Red Rising — A Dystopia That Spans the Solar System

I just finished books 1–3 of Red Rising by Pierce Brown, and I want to talk about it.

If you've read any modern dystopian fiction, the setup will feel familiar: a rigid caste system, a protagonist from the bottom who finds out the world is a lie, and a long fight to tear it all down. Red Rising hits every one of those beats. What makes it different is the scale. This isn't a single city or a single country. The stage is the entire solar system.

What It Gets Right

The world is big and the book actually uses that bigness. Factions, fleets, planets, moons — by the third book the conflict has grown into something that genuinely feels solar-system-wide, not just a backdrop with a couple of locations on it.

The characters are where it really got me. By the end of the first book I was attached to most of the main cast, and that only deepened through books two and three. When the stakes rise — and they rise constantly — it matters because you care about the people the stakes are landing on.

It's also, plainly, fun. Pierce Brown writes action well, the politics are messy in a satisfying way, and the twists land more often than they don't.

The Slow Start

I'll be honest: the first stretch of book one took me a little while to get into. The world-building is dense up front and the early chapters spend a lot of time establishing the setup before the story really opens up.

But once it got going, it got going. I was reading chapters at lunch during work. That's the test for me — if I'm finding fifteen-minute windows in the middle of a workday to pick a book back up, the book is doing its job.

The Movie/TV Problem

After finishing book three I went looking for news on an adaptation, because this series feels tailor-made for the screen. What I found instead was a graveyard of dead deals.
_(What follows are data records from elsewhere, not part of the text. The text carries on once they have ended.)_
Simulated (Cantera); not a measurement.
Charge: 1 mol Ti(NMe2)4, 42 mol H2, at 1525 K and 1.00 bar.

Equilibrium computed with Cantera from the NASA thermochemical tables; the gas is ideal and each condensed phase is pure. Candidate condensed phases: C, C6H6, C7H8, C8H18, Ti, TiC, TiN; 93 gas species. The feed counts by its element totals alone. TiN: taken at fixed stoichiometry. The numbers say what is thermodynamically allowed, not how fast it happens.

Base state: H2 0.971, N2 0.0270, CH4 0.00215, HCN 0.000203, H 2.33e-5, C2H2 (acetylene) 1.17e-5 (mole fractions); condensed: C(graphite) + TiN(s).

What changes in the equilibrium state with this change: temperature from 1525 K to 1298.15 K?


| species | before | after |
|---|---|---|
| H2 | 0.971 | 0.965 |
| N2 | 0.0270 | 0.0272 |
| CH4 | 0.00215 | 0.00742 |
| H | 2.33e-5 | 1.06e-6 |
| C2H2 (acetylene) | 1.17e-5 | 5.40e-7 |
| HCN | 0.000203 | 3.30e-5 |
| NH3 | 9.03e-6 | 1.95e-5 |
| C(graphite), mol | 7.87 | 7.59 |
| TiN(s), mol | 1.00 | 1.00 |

The problem is the same thing that makes the books great: the scope. A story that spans the entire solar system is expensive. Multiple TV and film projects have been announced and quietly fallen through, apparently because the budget required to do it justice is hard to justify.

Maybe someday someone takes the swing. I hope so. Until then, the books are the version that exists, and they're worth the time.

Would I Recommend It?

Yes — easily. If you're a fan of dystopian fiction, space opera, or (lucky you) both, this series should be on your list. Push through the slower opening and you'll be rewarded with three books that get bigger, faster, and better as they go.

I'm taking a short break before starting book four, but I'll be back.